Pioneer testing second horizon at Cosmo

Kristen Nelson

Petroleum News

Pioneer Natural Resources is testing rates from a second horizon at its Cook Inlet Cosmopolitan prospect, the company’s president and chief operating officer, Tim Dove, said Nov. 28.

Dove, in remarks to the FBR Capital Markets Investor Conference, said the company is drilling a two- to two-and-a-half-mile extended reach horizontal well. “And this is actually re-entering an existing wellbore and testing another horizon in this resource that has not been tested,” he said.

Pioneer Natural Resources Alaska President Ken Sheffield said in mid-November that the company was “wrapping up drilling operations” on the sidetrack Hansen 1A lL and hoped to have it “flow-tested by year end” (see story in Nov. 25 edition of Petroleum News).

The Cosmopolitan resource has been pegged at 30 million to 50 million barrels, and Pioneer has 100 percent of the working interest.

Dove said Pioneer has good information on rate from the first horizon “because it’s already been tested.”

The discovery well, the Starichkof State No. 1, was drilled by Pennzoil in 1967. The 12,112-foot vertical well was drilled from a jack-up and the company reported encountering the top of the Hemlock formation at 6,745 feet. Former Cosmopolitan operator ConocoPhillips drilled the Hansen 1 and 1A wells, a long-reach well and sidetrack, from the same onshore pad Pioneer is using.

Dove said in mid-2005 that the 2003 Hansen well and sidetrack “tested at a stabilized rate of 600 to 800 barrels a day over different intervals that lasted for three to four months.”

Second horizon the goal

The current well, the Hansen 1A 1L, targeted the Lower Tyonek sand-prone interval found in the Starichkof well, according to the third plan of exploration approved for Cosmopolitan by the Alaska Division of Oil and Gas in 2006.

“The whole objective here is to test this second horizon for its rate,” Dove said.

The purpose of the rate test is to “determine whether we can go essentially directly to a development of this project.”

With an oil refinery about 60 miles away, the Tesoro refinery at Nikiski, “we’ve got a ready market for oil.”

Pioneer expects to know something by the end of the year on the test results.

“So you should be paying attention to this — and it could be a potential new Alaska development for us,” Dove said.

Ready to drill at Oooguruk

At Oooguruk, the company’s development off the North Slope near Kuparuk, Dove said the company is ready to begin drilling in December. “All the other facilities have been put in place over the last couple of years.”

The first wells to be drilled will be injection and disposal wells, with the first producing wells to be drilled in the first half of 2008, he said.

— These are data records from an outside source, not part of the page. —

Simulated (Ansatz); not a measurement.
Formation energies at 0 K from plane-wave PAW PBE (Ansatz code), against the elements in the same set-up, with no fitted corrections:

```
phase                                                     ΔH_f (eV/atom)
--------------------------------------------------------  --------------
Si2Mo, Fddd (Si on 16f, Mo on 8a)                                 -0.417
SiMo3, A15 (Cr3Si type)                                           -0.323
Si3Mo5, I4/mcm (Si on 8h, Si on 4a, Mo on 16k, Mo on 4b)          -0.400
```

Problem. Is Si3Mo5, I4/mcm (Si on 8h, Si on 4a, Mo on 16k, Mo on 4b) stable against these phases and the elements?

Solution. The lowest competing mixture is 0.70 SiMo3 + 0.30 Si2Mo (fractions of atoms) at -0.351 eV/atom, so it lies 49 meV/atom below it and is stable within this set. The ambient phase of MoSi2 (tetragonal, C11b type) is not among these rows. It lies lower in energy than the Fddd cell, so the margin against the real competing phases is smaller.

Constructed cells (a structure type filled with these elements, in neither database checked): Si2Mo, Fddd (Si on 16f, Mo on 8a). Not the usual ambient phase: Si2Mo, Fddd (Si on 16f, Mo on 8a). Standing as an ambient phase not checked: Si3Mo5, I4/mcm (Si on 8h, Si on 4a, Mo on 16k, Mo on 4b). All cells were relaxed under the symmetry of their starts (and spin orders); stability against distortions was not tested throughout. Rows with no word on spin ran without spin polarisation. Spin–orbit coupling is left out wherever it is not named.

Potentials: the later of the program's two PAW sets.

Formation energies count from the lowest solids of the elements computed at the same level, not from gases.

Pioneer expects first sales of oil from Oooguruk in mid-year 2008.

Drilling will be ramped up through 2010 — as will production rates, Dove said. Peak production of 15,000 to 20,000 barrels per day is expected in 2010 from the estimated 70-90 million barrels of oil. Pioneer has a 70 percent working interest at Oooguruk; its partner is Eni.

Dove said Pioneer thinks “there are other opportunities in the area that we can also reach from this island. …”

“So this will be a major growth vehicle for us, too, as we ramp up the production from this facility.”

The company has spent hundreds of millions at Oooguruk but hasn’t yet been able to book reserves because of Securities and Exchange Commission guidelines, but expects Oooguruk to contribute “substantially, without a lot more capital” going into the project since capital costs remaining are for drilling.

With Oooguruk and other projects coming online, the company’s cash flow position should improve he said, although “obviously we haven’t seen the other shoe drop in terms of what’s going to happen with costs if we really are in a 95-dollar-oil world on a sustained basis, because costs today, you’d say, are probably more oriented toward the 70-dollar plateau we seem to have reached earlier in 2007.”